Thanks Clint.
We still have a number of concerns, many of which have been captured in the minutes and, in past meetings, received commitment from DigiCert that these would be addressed.
To avoid circulating a bunch of Word docs around, it seems like a reasonable next step would the conversion to Markdown and having inline discussion.
Thematically, these elements include:
- The solution for this needs to be a clear articulation of the priority of activities, and a commitment in charter that the identity work does not begin unless and until a common baseline has been delivered for email/domain validation
- It looks like there was some concern about why this bullet existed, and its removal might have just been due to lack of context with the past discussions
- It introduces a new issue, regarding "end of life", which potentially allows one to declare an "end of life" in 2038, and then ceases all maintenance, while qualifying "support" as providing online documentation
- Given that this document strives to be a living document of best practices, the intent in Ballot 205 and with the original (now stricken) language was to ensure that participants were invested in the success of the ecosystem. I'm not sure this proposed change adequately encourages this?

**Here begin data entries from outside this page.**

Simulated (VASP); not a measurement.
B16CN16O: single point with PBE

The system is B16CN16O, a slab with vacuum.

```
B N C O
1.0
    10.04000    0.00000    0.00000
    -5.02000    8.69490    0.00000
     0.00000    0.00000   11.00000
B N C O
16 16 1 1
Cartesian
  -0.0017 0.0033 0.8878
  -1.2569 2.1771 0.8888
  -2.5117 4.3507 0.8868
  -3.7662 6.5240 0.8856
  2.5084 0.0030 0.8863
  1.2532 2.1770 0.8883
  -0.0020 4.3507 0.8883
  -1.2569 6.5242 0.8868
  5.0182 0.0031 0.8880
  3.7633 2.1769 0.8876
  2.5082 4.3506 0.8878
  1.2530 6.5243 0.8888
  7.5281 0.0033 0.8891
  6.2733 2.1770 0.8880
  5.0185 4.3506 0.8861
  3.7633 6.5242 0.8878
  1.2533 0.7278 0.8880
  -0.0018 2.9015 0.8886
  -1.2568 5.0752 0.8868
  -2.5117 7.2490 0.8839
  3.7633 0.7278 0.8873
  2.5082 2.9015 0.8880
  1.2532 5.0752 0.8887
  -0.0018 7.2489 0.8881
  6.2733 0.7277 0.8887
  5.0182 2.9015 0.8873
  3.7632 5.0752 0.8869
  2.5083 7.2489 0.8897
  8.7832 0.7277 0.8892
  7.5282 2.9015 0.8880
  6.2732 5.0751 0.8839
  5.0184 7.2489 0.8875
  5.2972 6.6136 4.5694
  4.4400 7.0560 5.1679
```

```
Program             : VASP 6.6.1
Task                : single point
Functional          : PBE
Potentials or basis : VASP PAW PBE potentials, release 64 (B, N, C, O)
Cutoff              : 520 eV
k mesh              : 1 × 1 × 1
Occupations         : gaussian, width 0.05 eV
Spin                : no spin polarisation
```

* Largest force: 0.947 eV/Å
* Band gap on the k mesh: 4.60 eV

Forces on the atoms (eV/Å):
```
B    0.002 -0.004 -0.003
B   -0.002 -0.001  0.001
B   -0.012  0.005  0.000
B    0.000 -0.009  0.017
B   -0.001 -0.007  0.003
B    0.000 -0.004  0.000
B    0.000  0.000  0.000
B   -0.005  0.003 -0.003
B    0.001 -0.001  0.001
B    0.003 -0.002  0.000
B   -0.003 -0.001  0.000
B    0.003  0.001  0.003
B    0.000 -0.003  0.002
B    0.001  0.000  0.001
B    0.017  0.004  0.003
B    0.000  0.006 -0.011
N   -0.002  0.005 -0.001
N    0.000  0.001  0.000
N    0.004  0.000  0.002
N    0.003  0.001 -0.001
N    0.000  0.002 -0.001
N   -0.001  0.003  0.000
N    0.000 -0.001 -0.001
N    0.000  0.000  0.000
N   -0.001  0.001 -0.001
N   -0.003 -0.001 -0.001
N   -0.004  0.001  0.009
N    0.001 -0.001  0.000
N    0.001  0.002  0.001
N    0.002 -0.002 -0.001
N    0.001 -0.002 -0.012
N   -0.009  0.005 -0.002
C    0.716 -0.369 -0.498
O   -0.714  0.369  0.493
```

- To be fair, this is somewhat mooted by the fact that if the Forum fails to be a useful venue for discussion, Root Programs can and will make and discuss changes through their existing Root Program policies, so it may be that this is perfectly fine, but just sets up that probability even greater
4) The use of "publicly trusted root" and "publicly trusted" certificate are ill-defined
- We know and have seen repeatedly the concerns and confusion this causes in the SCWG
- Any attempt to tie this back to Certificate Consumer is just going to create a circular dependency
- The SMCWG's scope is to create a common set of minimum guidelines which can be used by Certificate Consumers in evaluating Certificate Issuers, such as by Certificate Issuers incorporating these guidelines into their CP/CPS and through the use of audits which derive auditable criteria that evaluate against such guidelines
These are just a small sampling of some of the issues we've discussed in the past. I appreciate the energy towards getting this out, and I'm glad to see that progress is being made in actually updating these to reflect discussions, but despite the amount of time that's passed since we first began discussing, there are still many core, systemic issues to work through, and still ample feedback that has been provided in good faith that has been committed to be integrated, but not yet integrated. I don't mean that as a criticism for Apple's many welcome improvements, merely that we should continue with this enthusiasm to update, while making sure we're not overlooking things.